Hewn down during WW2, Ginkgo 2.0 planted in Tallinn

Dirk Clausseni (paremal) ja Fabian Clausseni ettevõtmisel sirgub eilsest Tallinnas veel üks hõlmikpuu. Puu juures on metallist tahvel, mis möödakõndijatele konteksti avab.

PHOTO: Sander Ilvest

Amid the noise of the construction works going on, the green zone of the Tallinn Old City Harbour was yesterday enriched by a young ginkgo seemingly undisturbed by it all.  The story goes back for almost 70 long years. 

It was back during the WW2 days that a mighty and magnificent ginkgo is said to have beautified the harbour area here. To his sorrow, a German navy officer Theodor Claussen was forced to hew it down in 1943, to defend the harbour. A man interested in botany, he never really got over it and desired to return someday to plant another one.

Alas, Theodor Claussen passed on before the USSR unravelled and never made it here.
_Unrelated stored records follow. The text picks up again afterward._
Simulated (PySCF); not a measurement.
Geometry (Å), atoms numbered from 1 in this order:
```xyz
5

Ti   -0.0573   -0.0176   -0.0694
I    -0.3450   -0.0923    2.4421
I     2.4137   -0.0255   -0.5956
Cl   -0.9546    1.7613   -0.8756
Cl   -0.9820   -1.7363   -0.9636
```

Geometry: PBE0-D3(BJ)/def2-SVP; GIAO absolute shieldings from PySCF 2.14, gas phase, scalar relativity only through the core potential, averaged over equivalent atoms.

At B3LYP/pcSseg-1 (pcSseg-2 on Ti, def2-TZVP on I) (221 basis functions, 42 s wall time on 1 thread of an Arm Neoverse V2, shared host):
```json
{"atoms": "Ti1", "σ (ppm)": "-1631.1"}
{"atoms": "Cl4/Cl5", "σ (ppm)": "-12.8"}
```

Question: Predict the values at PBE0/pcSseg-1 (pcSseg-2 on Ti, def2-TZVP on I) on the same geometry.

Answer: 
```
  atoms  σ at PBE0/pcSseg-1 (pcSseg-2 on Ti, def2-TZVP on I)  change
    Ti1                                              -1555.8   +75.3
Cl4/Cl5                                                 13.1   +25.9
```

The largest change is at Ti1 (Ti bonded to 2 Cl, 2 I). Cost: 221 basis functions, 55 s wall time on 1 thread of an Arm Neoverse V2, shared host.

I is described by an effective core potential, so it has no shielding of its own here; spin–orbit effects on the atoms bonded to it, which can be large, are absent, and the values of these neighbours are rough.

Dirk Claussen wanted to do what was in Father’s heart. Meanwhile, his wife and son beat him with the project and planted one for Dirk’s birthday.   

Yesterday, the family gathered at the location to festively plant the three in honour of Estonia’s independence.  

With excitement, the family will be following the growth of the tree. According to German Ambassador Christoph Eichhorn participating in the ceremony, this is a sign of the strong Estonian-German friendship, as well as of peace – to be talked about in times to come.

Tellingly, such trees are known to grow to be nearly a thousand years old, and end up standing 35 metres tall.